Maybe I’ll see it in a couple weeks…
Off shore oil rigs stretch from Long Beach to Santa Maria on the coast of California. Some are decommissioned, but most are still in active operation. These rigs are in deep water; their support structures rise from depths of 600 feet. These pillars and cross beams act as an open water oasis – a home for reef & wall critters, and a resting/feeding stop for open ocean species. These rigs are also no-take zones, which mean there is no fishing or harvesting allowed near them.
Some of these rigs allow dive boats to bring out scuba divers to explore the bits of life that now call the support structure home. The Eureka Oil Rig off the coast of Long Beach is one of those rigs. I signed on with three other divers to explore the rig and then chum for sharks in the Avalon Channel with the Psalty V out of San Pedro.
We were lucky and caught 60 foot visibility on the rig that morning. Sea lions barked from the catwalks above, but didn’t get in the water to play. The supports are covered in anemones, scallops, and invertebrates. In parts the supports are at angles, in other parts, vertical in groups, like Greek columns. Reef fish like sheephead, calico bass, and garibaldi buzzed around us as we explored. In open ocean away from the structure I found several types of salp – barrel shaped filter feeders. It was a gorgeous dive.
Next up we chummed for several hours in hopes of finding some blue or mako sharks in the channel. Unfortunately, nothing showed up. Another unfortunate indication that shark populations are decimated. It used to be a sure thing to find sharks in the channel, now sightings are very rare. With time and proper legislation and enforcement, some day it may be a sure thing again.

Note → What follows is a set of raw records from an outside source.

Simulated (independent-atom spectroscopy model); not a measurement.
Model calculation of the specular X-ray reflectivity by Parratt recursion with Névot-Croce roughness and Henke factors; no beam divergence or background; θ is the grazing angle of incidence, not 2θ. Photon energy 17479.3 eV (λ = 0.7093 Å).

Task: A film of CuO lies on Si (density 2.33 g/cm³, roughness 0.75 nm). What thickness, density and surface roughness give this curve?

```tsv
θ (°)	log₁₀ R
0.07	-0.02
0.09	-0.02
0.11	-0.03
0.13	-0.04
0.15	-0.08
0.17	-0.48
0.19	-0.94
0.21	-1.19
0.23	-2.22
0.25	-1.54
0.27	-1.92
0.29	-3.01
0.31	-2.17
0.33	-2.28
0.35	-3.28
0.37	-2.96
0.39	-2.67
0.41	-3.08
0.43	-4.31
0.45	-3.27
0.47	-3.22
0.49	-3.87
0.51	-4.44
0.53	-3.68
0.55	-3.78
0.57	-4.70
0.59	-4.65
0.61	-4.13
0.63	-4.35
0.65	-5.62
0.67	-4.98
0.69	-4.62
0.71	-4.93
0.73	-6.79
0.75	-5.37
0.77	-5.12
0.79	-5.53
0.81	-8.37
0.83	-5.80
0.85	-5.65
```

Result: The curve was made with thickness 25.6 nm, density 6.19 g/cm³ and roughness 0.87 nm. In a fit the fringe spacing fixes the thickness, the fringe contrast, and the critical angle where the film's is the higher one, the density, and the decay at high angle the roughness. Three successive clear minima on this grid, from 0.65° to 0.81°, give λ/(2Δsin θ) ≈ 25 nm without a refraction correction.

TIME has a great story up by John Cloud called Shark Frenzy in Solana Beach. It has some great quotes:
The media was fascinated because shark attacks are sickeningly grisly and cosmically rare. Your chances of being killed by a shark in any given year are about 1 in 280 million, according to the Harvard Center for Risk Analysis. Your chances of dying in a car accident are about 1 in 6,700. In other words, you would have to swim in the ocean 41,000 times a year (or 112 times a day, or seven times every waking hour) before swimming in shark habitats became as dangerous as driving your car a single time…
That’s one reason local officials’ response to Martin’s death was so transparently silly. For 72 hours, they banned ocean swimming along a 13-mile swath from South Carlsbad State Beach to Torrey Pines State Beach. That’s like a ban on leaving your home after a thunderstorm. Actually, statistically speaking the latter ban would make more sense: Your chances of dying after being struck by lightning are 1 in 3 million, about 93 times more likely than dying after an altercation with a shark.
He also brings up an interesting point – this may influence the Children’s Pool debate in La Jolla. Some may argue that having a beach full of plump seal treats near public beaches is tempting fate. I think that statistical chance is still so remote that it doesn’t play into the debate. But who knows, people can be emotional, facts can be sensationalized. I think the family handled the press pretty well:
…a reporter asked whether the family would stop swimming in the ocean, and Jeff Martin said quickly: “No.”
“Can you elaborate on that?” the reporter asked.
“I went surfing yesterday. Does that help?” Martin said, a bit sharply. “I’m taking my boys out tomorrow.”
A triathlete in training swimming with 10 others at Fletcher Cove was bitten once on the legs by a shark, and died from blood loss this morning. My heart goes out to relatives and friends. Hopefully this incident will be portrayed respectfully and accurately in the media. This was an unfortunate incident, but it is important to remember that it is also extremely rare – there was only 1 death world wide last year from sharks.
Update from one of the dive lists I’m on: A group of research divers from Scripps was in the same location this morning and noted very bad visibility because of plankton blooms. The few shark bites that do happen are frequently in very low visibility situations – the shark can sense there is a mammal near with electroreception and lateral lines but mistakes the victim for a normal prey animal, like a seal or sea lion. This is why most attacks are just bites – once the shark realizes that it bit something it wasn’t expecting, it releases and usually doesn’t bite again. Unfortunately because of the size of great whites, one exploratory bite can enough to cause death by blood loss.
I had heard about Sharkwater on the film festival circuit for a year, but wasn’t ever in a place where it was showing. It came out on dvd last week and I finally watched it last night. Sharkwater is really three movies in one. Part nature documentary on sharks, part educational documentary on shark finning (mostly for sharkfin soup aka fishwing), and part docu-drama. Rob Stewart has some beautiful underwater footage in the movie, and one could see how that was how the movie started out. But the hook of the film is the drama they encounter in Guatemala, Costa Rica, and Ecuador.
That drama ties into explaining the sharkfinning industry, and just how dangerous it is to the ocean – our lungs. The movie doesn’t hold back in terms of imagery. In addition to finning sharks, the viewer is shown exactly what longlines are, and just how wasteful and brutal they are for large fish species. Today, it is estimated 90% of shark populations are gone from our seas. The removal of this top predator from the oceans will have a huge impact on an already off-balance ecosystem.
Though parts of the movie are hard to watch, I think it is a very important film to get into the public consciousness. Unless laws and enforcement change, most species will be gone within a decade.